While the Guardian reported a sharp rise in executions in Iran, Iraq and Saudi Arabia, according to Amnesty International the number of executions decreased elsewhere in the region.

In comparison to 2010, the number of executions during 2011 was actually less in Egypt (one in 2011 compared to four in 2010), Bahrain (none in 2011 compared to one in 2010) and Yemen (decreasing from 53 to 41).  

Iran has the lion's share of confirmed instances of the death sentence being carried out. Amnesty's report recorded 360 executions, 50 of which were public, which is an increase of over 100 compared to 2010.

Amnesty's study repeatedly questions the credibility of official figures in many countries, claiming, for example, that a further 274 executions in Iran were not officially logged. The same goes for China, for which the organisation refuses to publish figures. From reports the number, Amnesty writes, is in the "thousands."

The Guardian's claim that Middle Eastern countries are now using the death sentence as a counter-measure to dissenting protesters is challenged by the situation in Egypt.

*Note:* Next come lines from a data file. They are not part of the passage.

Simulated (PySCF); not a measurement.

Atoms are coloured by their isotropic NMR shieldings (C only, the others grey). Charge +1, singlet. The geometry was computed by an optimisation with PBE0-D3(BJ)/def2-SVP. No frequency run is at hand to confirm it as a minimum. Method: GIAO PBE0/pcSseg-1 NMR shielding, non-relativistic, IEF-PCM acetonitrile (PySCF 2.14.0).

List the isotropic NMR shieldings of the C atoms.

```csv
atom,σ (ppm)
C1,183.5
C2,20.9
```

Egypt successfully implemented 185 death sentences in 2010 but carried out 62 less in 2011. This number is particularly striking due to the arbitrary nature of the judicial system in post-Mubarak Egypt.

Since the Supreme Council of the Armed Forces (SCAF) assumed power in February 2011, over 12,000 civilians, mostly protesters, have faced military trials, often on trumped up charges without lawyers, the right to call witnesses or to appeal.  

In addition, the SCAF added new offences to the range of crimes punishable by death in Egypt, including rape, sectarian violence and "thuggery," the Amnesty report said.

However, according to Amnesty, only 17 death sentences were passed in these military tribunals contributing to the overall number of 123 receiving the death penalty last year, compared to 185 in 2010.

Mona Seif, a member of No to Military Trials For Civilians, an Egyptian civil society group campaigning to free prisoners and to end the practice, said she didn't believe that the death penalty per se was a weapon used to quell dissent. She added that only one activist potentially faced execution from a military court but his case was then handed over to civil jurisdiction.

Seif also believed that it was very possible for death sentences awarded by military courts to be repealed, citing a recent case where a 19-year-old was sentenced to life by a military tribunal but on appeal was found not guilty and freed.

Egypt's ruling military council has been harshly criticised for it brutal methods of putting down protests. Its military tribunals have been condemned as a tool to control and persecute dissenters. Nevertheless handing out death sentences appears to be subject to strict judiciary rules, even within the military courts, which are notoriously unregulated and opaque.

Amnesty's report also highlighted exceptional cases where judicial systems were non-operational such as in Libya.

It mentioned the extra-judicial executions during the Libyan revolution, which were carried out by both the forces loyal to the late president Muammar Gaddafi and the rebels. The ousted leader himself was, of course, executed without trial.

In Bahrain, where the regime faced a serious threat of being overthrown by an ongoing uprising started in February 2011, four more death sentences were announced in 2011 than in 2010 but none were carried out.

Syria, on the other hand, is the clearest case where the regime may be carrying out executions in reaction to the ongoing uprising, which began in March last year.

The regime issued a law late-December 2011, as the revolution was gathering support, "allowing for a death sentence for anyone providing, or helping to provide, arms 'intended for the carrying out of terrorist acts'," the report said.

The number of executions in Syria in 2011 is, however, not obtainable, Amnesty added.

Other than Iran, Saudi Arabia and Iraq are the only other countries where it is confirmed that executions soared in 2011 compared to 2010. The numbers more than tripled in both countries in a year, rising from 27 to 82 in Saudi Arabia and from 1 to 68 in Iraq.

It is not clear however if the executions are, as the Guardian claims, to "deter the wave of uprisings sweeping the Arab countries."

 As Amnesty says about Saudi Arabia, the death penalty in 2011 was applied to "a wide range of offences ranging from murder, rape, robbery and kidnapping to, sorcery and drugs-related offence."